Amazon EBS Failure Brings Down Reddit, Imgur, Others 176
Several readers have sent word of a significant Amazon EBS outage. Quoting:
"Amazon Web Services has confirmed that its Elastic Block Storage (EBS) service is experiencing degraded service, leading sites across the Internet to experience downtime, including Reddit, Imgur and many others. AWS confirmed on its status page at 2:11 p.m. ET that it is experiencing 'degraded performance for a small number of EBS volumes.' It says the issue is restricted to a single Availability Zone within the US-East-1 Region, which is in Northern Virginia. AWS later reported that its Relational Database Service (Amazon RDS) and its Elastic Beanstalk application plaform also experienced failures on Monday afternoon."

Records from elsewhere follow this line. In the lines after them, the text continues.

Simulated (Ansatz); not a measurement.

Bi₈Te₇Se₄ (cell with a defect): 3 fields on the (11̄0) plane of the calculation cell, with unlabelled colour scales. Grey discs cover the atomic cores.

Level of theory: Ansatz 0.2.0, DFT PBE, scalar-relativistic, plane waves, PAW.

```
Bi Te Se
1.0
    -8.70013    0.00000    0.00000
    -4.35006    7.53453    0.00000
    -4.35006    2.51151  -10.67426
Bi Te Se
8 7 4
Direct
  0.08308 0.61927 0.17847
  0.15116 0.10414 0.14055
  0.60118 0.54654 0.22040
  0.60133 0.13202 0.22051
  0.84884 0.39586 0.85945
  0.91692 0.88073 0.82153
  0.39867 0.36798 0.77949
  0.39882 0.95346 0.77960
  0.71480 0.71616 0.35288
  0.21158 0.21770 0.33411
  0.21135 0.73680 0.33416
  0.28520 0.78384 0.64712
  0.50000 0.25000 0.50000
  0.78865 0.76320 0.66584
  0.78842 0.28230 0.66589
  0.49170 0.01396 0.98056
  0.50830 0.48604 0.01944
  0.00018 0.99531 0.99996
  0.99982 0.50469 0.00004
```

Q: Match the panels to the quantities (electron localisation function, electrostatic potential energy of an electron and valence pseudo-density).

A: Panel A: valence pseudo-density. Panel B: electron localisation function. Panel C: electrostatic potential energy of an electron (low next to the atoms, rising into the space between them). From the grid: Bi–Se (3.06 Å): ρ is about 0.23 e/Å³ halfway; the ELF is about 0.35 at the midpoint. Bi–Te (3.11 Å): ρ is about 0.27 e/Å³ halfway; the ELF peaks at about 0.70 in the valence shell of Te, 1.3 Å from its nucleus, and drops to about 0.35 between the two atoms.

But But But (Score:5, Insightful)
It's the cloud! It's like never like down, and webscale!
Bright and Sunny Skies Today! (Score:5, Insightful)
Do you still think that putting your digital life in the "cloud", without any ability to fall back on a physical hard drive or device, is a good idea?
Re:Bright and Sunny Skies Today! (Score:3, Insightful)
Because physical servers don't ever fail?
wow, mainframe problems in the cloud (Score:5, Insightful)
Re:Low Availability? (Score:5, Insightful)
Re:No Fancy Uptime Numbers for them (Score:4, Insightful)
Hey, look everybody, the cloud is still up! You can't do near as much as you usually can, but it's up! 100% uptime! Woo!
Re:Bright and Sunny Skies Today! (Score:5, Insightful)
Your SLA is only as good as your weakest link. Granted, some of these sites may not have SLAs, but if you have an external vendor providing some of this stuff, and their service levels suck, then your service level can't be any better.
For me, I can't see why companies would be willing to do this kind of thing. The risks are just too high.
Because many companies are not willing to spend what it takes to get availability greater than what they can get at Amazon - especially if they take advantage of multi-AZ or multi-region redundancy.
Sure, having a physical server at the office that you know you can fix by buying parts at the local computer store sounds attractive. Until the day you find that your building has burnt to the ground. Or a truck knocked over the utility pole providing network and electricity to your building. Or you discover that when you looked at the flood maps to make sure you weren't in a flood zone, the maps didn't account for a water main breaking and flooding the basement where your telecom equipment is... or the clogged roof drains that let 20,000 gallons of water to build up on the roof during a rainstorm until the roof collapsed and flooded your datacenter. Or the earthquake (or hurricane or tornado or flood or whatever) that takes down your site for days or weeks or even months, and your employees are more concerned with surviving than trying to get your critical systems back online.
Meeting an SLA for your own facility only works when that facility is running, and often the company that rents office space has little control over the facility.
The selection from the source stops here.